National security law will come: Carrie Lam

HK leader offers no timetable but says it will be introduced when the time is ripe

Hong Kong Chief Executive Carrie Lam hinted last month that the new law would come sooner rather than later.
Hong Kong Chief Executive Carrie Lam hinted last month that the new law would come sooner rather than later.

HONG KONG • A new national security law, which had been put off after a massive protest demonstration, will be implemented "when the time is ripe", said the territory's Chief Executive Carrie Lam yesterday.

She did not give a timeframe but told reporters its implementation "must be carried out" completely when the "conditions are right".

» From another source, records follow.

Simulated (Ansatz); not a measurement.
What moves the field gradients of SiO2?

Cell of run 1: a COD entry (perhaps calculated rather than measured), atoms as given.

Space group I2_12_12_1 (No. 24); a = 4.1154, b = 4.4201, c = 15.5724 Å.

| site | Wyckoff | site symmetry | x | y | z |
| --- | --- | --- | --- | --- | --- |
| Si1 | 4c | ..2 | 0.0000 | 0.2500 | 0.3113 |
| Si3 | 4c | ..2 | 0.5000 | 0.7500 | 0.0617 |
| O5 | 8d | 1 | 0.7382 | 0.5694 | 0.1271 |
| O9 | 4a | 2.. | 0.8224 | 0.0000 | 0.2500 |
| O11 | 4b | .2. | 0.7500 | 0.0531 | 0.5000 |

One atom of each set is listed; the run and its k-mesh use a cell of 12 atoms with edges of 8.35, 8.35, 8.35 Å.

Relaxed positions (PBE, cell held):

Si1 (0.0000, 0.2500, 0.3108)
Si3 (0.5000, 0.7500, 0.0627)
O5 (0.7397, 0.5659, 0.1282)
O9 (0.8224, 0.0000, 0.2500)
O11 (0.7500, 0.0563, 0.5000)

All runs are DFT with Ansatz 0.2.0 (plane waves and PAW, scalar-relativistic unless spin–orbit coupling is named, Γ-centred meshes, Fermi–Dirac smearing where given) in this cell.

Mrs Lam gave the response to the media on her return from Beijing, when asked if the government would hasten the process of introducing the new law, following a controversial talk on Tuesday by pro-independence activist Andy Chan Ho Tin at the Foreign Correspondents' Club (FCC).

She noted that her administration has been tasked to safeguard national security under Article 23 of the Basic Law, the city's mini-Constitution.

The Article requires Hong Kong to enact its own national security legislation to prohibit treason and subversion against Beijing.

In September 2002, it released its proposals to implement Article 23. And in February 2003, it introduced a National Security (Legislative Provisions) Bill to the Legislative Council, sparking an intense debate in the city on the potential impact of the new provisions on human rights, especially the right to freedom of expression and assembly.

It culminated in a massive demonstration on July 1, 2003, by half a million Hong Kongers who feared an erosion of civil liberties. The government later withdrew the proposed legislation.

In April this year, Mrs Lam said the city was still not ready for the new law even though Beijing officials, like liaison office chief Wang Zhimin, had intensified warnings that laws on offences such as treason and sedition were overdue and were needed to tackle independence advocacy.

Last month, she hinted the law would come sooner rather than later. She also said she would not "shelve" the issue. What she would do is to continue to create "the favourable condition" for implementing the legislation, she added, by improving public trust in the government.

But the Tuesday talk appears to have raised temperatures in Beijing, which had earlier asked the FCC to cancel the event.

The FCC turned down the request and reiterated that it neither endorses nor opposes the views of its speakers, who touch on a wide range of topics.

Also, in the two weeks leading up to the talk, political heavyweights, including the territory's former chief executive Leung Chun Ying and its last British governor Chris Patten, weighed in on the issue.

Mr Chan, whose unregistered Hong Kong National Party is facing a ban, had declared in his talk that the only way for Hong Kong to truly achieve democracy is independence.

He argued that Hong Kong was a colony of China and the "one country, two systems" model has failed.

Both the Hong Kong and China authorities condemned the talk, blasting it as a violation of the Basic Law and a direct affront to the national sovereignty, security and territorial integrity of the mainland.

The day after the talk, Beijing's top official handling Hong Kong and Macau affairs, Mr Zhang Xiao-ming, was reported to have said the FCC had broken the law by hosting an event involving Mr Chan.

Mr Zhang said that in allowing the talk by an activist calling for independence, the FCC had not just been "unfriendly" to China, but also "aided separatism".

Some political observers said the FCC saga is part of a calculated effort to prepare the city for the eventual promulgation of the hugely unpopular anti-subversion law.

Professor Willy Lam of the Chinese University of Hong Kong said past events, including the jailing of young activists and the latest FCC saga, "are part of a well-orchestrated, well-organised effort by Beijing to close the window on free speech, free assembly, free expression of wills, freedom of organisation and so forth, using the 'pro-independence movement' as a pretext".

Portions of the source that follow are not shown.